Court allows trafficking victims to depose from Odisha

For the first time in Karnataka, a sessions court has ordered that victims of bonded labour relocated to the safety of their home towns can depose through video conferencing.

The order by the third additional district and sessions judge, Anekal, was passed in a case dating back to 2014. Three persons from Odisha’s Bolangir district - Susheel Jaal, 30, Sumithra Jaal, 20, and Urmila Jaal, 7, witnesses in the case, have been allowed by the court to testify from a civil court in Bolangir.

Sessions judge Syed Baleegur Rahaman has written to the registrar of civil court in Bolangir to arrange for video conferencing for the examination of the witnesses.

“If the witnesses do not understand Kannada, Hindi or English, the registrar, civil court, Bolangir, is requested to appoint a translator, for recording their evidence,” the court said.

The case pertains to 2014, when the anti-human trafficking unit, along with the district administration and the police arrested a brick kiln owner for trafficking people and
employing them as bonded labourers.

Following the raid, 11 persons of three families from Bolangir, including three young children, were rescued. Except for a one-year-old child, all the persons, including children aged six, seven and 11 years, were working for a year as bonded labourers in the brick kiln. They were not allowed to go home even for funerals and were forced to work 14 hours, seven days a week, for poor pay.

The Attibele police, who conducted detailed inquiries, booked a case against the brick kiln owner.

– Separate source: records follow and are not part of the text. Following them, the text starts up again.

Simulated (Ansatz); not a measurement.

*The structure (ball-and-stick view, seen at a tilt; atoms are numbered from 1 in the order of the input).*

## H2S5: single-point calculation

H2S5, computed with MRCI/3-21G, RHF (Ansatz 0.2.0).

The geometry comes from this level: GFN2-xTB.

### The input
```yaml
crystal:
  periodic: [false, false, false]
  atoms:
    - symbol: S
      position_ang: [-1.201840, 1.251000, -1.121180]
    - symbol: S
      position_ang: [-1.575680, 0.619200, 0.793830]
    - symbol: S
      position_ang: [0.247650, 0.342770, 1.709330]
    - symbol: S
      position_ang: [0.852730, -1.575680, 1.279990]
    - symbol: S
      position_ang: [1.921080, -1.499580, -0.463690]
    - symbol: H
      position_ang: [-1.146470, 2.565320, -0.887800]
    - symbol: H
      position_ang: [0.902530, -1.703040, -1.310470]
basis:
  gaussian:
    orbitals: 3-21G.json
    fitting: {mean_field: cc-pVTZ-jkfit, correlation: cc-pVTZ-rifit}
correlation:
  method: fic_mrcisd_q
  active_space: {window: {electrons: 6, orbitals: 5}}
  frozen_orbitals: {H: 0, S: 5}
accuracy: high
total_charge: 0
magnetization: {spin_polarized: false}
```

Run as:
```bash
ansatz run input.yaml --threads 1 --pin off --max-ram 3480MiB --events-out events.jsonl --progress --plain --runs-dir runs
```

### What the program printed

A senior advocate told DH that the order is unprecedented and goes a long way in reforming the way such cases are dealt with, by the lower courts.

“Witnesses fail to depose before the court due to various reasons, including fear of the accused. Allowing them to depose from their hometowns will reduce such incidents,” he said.

International Justice Mission (IJM), which has been working in rescue and rehabilitation of bonded labourers, welcomed the ‘landmark’ order.

“This has the potential to set a precedent for future bonded labour and trafficking cases, whereby victims can depose via video conferencing from their native places. It may also assist in the speedy and efficient disposal of bonded labour cases,” IJM said.